26 Février 2016
February 24, 2016
The judiciary has challenged the government’s decades-long refusal to give “hibakusha” (A-bomb survivors) status to people who were outside the official “atomic-bombed areas” at the time of the 1945 nuclear attack on Nagasaki.
A group lawsuit was filed by 161 plaintiffs who experienced the atomic bombing in Nagasaki but have been denied government support as hibakusha because they were 7 to 12 kilometers from ground zero and outside the official “atomic-bombed areas.” The Nagasaki District Court on Feb. 22 recognized 10 of the plaintiffs as hibakusha.
When a system was set up in 1957 to provide official support to hibakusha, the central government designated atomic-bombed areas according to municipal boundaries of the time, and the areas were gradually expanded over time.
Although the Nagasaki court acknowledged only a small number of the plaintiffs as hibakusha, the ruling is of considerable significance.

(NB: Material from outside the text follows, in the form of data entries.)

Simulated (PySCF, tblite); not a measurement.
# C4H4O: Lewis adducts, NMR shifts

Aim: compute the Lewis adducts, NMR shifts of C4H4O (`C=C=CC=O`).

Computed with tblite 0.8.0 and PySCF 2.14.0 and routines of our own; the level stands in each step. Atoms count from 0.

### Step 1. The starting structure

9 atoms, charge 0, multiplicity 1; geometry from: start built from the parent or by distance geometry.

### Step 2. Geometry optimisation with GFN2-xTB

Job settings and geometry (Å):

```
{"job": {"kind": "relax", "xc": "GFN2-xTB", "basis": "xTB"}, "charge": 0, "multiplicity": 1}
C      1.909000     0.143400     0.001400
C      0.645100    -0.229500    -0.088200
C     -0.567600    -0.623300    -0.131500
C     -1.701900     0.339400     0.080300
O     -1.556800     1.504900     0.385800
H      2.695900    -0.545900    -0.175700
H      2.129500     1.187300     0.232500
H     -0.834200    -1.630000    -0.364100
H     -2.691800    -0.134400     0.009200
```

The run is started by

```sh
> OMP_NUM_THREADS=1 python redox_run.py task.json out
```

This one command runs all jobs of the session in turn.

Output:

The traditional system of sorting hibakusha and non-hibakusha just on the basis of whether they were inside or outside the demarcation lines was never reasonable. The government must revise this system to deal more flexibly with individual cases.
Theoretically, no initial radiation from the nuclear blast reached the locations where the plaintiffs were at the time of the bombing. But during the trial, much of the argument focused on the possibility that they suffered health damage from radioactive materials that were carried fairly long distances by dust and rain.
The government always maintained that any exposure to radiation should be negligible outside the atomic-bombed areas. However, the Nagasaki court ruled that, in consideration of internal radiation exposure from breathing and ingesting contaminated food and drink, it was possible for people to have been exposed to high-level radiation even in some areas outside the officially designated areas.
The court effectively urged the government to step out of its inflexible mind-set.
And based on data concerning the 2011 accident at the Fukushima No. 1 nuclear power plant run by Tokyo Electric Power Co., the court indicated that 25 millisieverts--an equivalent of 10 years of exposure to radiation occurring in nature--as the level that causes health damage.
However, it would be difficult to use that level as a new yardstick for determining who are hibakusha and who are not.
Because World War II ended shortly after the Hiroshima and Nagasaki bombings, there is only a limited amount of research data available to estimate the levels of radiation the citizens of these cities were exposed to.
And legally, the status of hibakusha is not determined by radiation doses.
The reality of science today is that there are still many unknowns about the effects of nuclear bombs on the human body. Therefore, it is unreasonable of the government to refuse to acknowledge people as hibakusha unless they can present scientific proof.
We think the realistic approach would be to still use the atomic-bombed areas as a basic criterion but acknowledge anyone as hibakusha--unless there is irrefutable proof to the contrary--even if they were outside the designated areas at the time of the blast.
In Hiroshima, people who were exposed to radioactive “black rain” outside the designated areas went to court last autumn, demanding to be recognized as hibakusha. It is just too sad that survivors of the atomic bombings still have to fight the government 70 years after the war.
Older plaintiffs are dying. There is no time left. The government must take urgent action to put the matter to rest.